Date: 2011-02-01 07:58 am (UTC)
From: [identity profile] istar.livejournal.com
Har har. :) I also doubt I'll be forever alone, although it's far preferable to being in a bad relationship.

In my experience, passion comes naturally when common interests and conversation converge. I read PUA stuff regularly, and I understand that it's undesirable in the PUA community for men to share intellectual interests with the women they are interested in boinking. But that seems weird to me.

Date: 2011-02-01 04:17 pm (UTC)
From: [identity profile] gentlemaitresse.livejournal.com
In my experience, passion comes naturally when common interests and conversation converge.

I agree with you, and I'd add a shared sense of humor, as well.

Date: 2011-02-01 05:40 pm (UTC)
From: [identity profile] adam--selene.livejournal.com
"How would you generate passion?"

Remove comfort? ;-) Actually closer to the truth than you might think.

Absence generates passion, or rather returning from absence. Those business trips are somewhat useful.

Getting away from the comfort of home (as a couple alone) generates passion.

Passion doesn't go away, it just gets buried under other things.

In my experience anyway.

What does only last 18 months (or even much less) I'd categories as attraction-lust.

Date: 2011-02-01 07:32 pm (UTC)
From: [identity profile] deeptape.livejournal.com
Agreed, it's a fire that must be tended. : )

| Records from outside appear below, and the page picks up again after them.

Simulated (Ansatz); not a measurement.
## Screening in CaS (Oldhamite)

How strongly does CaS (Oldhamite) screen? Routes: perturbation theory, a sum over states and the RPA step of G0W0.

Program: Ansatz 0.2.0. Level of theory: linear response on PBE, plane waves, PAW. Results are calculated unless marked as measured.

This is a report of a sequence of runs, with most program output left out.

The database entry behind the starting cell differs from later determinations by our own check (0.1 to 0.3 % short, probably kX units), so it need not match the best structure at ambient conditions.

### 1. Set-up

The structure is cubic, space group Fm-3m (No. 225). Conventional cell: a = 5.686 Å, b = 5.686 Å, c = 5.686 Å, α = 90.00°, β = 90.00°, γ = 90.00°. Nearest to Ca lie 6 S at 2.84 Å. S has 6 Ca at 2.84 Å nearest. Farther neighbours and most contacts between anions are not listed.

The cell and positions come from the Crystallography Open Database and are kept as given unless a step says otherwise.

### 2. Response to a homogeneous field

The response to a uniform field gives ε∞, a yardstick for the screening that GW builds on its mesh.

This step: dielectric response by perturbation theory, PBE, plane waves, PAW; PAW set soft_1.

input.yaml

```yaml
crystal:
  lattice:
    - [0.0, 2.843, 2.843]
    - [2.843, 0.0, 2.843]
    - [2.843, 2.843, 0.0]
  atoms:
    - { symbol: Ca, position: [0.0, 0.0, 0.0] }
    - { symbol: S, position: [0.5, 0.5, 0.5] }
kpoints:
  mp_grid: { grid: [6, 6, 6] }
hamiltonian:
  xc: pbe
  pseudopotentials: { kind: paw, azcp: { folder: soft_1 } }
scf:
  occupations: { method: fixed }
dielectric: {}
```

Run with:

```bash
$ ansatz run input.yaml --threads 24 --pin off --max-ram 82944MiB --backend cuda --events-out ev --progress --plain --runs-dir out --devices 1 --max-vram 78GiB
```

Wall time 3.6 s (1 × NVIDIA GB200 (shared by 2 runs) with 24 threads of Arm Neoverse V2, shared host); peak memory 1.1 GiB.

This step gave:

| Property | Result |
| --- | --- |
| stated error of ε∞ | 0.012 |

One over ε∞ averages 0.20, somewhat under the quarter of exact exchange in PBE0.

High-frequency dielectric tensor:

Date: 2011-02-01 05:57 am (UTC)
From: [identity profile] madbard.livejournal.com
People who conduct studies by definition know nothing about passion. :)

Date: 2011-02-01 06:23 am (UTC)
From: [identity profile] evillinn.livejournal.com
Yeah, I don't buy it. I think it has more to do with people in our culture believing that "successful relationship" means everything is magical and happens automatically without the person's active engagement.

A whole bunch of a lasting relationship is mundane life. But just like any other part of life, you create the best parts by taking interest in it and making it what you want. Life is life - day to day existence punctuated by the things you pursue with passion, one of which can be your relationship.

Date: 2011-02-01 12:47 pm (UTC)
From: [identity profile] pasquin.livejournal.com
That's why I like to keep women in a constant state of WHATTHEFUCK.

Date: 2011-02-06 11:46 pm (UTC)
From: [identity profile] klrmn.livejournal.com
learn new things, together or separately, and share them with each other
go new places, try new things together

this probably falls under the category of 'remove the comfort' [livejournal.com profile] adam__selene mentioned

[livejournal.com profile] akienm and i celebrate our 5 year aniversary next week, and while sometimes the passion isn't as obvious for a few days or couple of weeks, it's definitely still there waiting for the right opportunity.

hi, i don't know if we've met in person. i got here from [livejournal.com profile] traumentwerfer.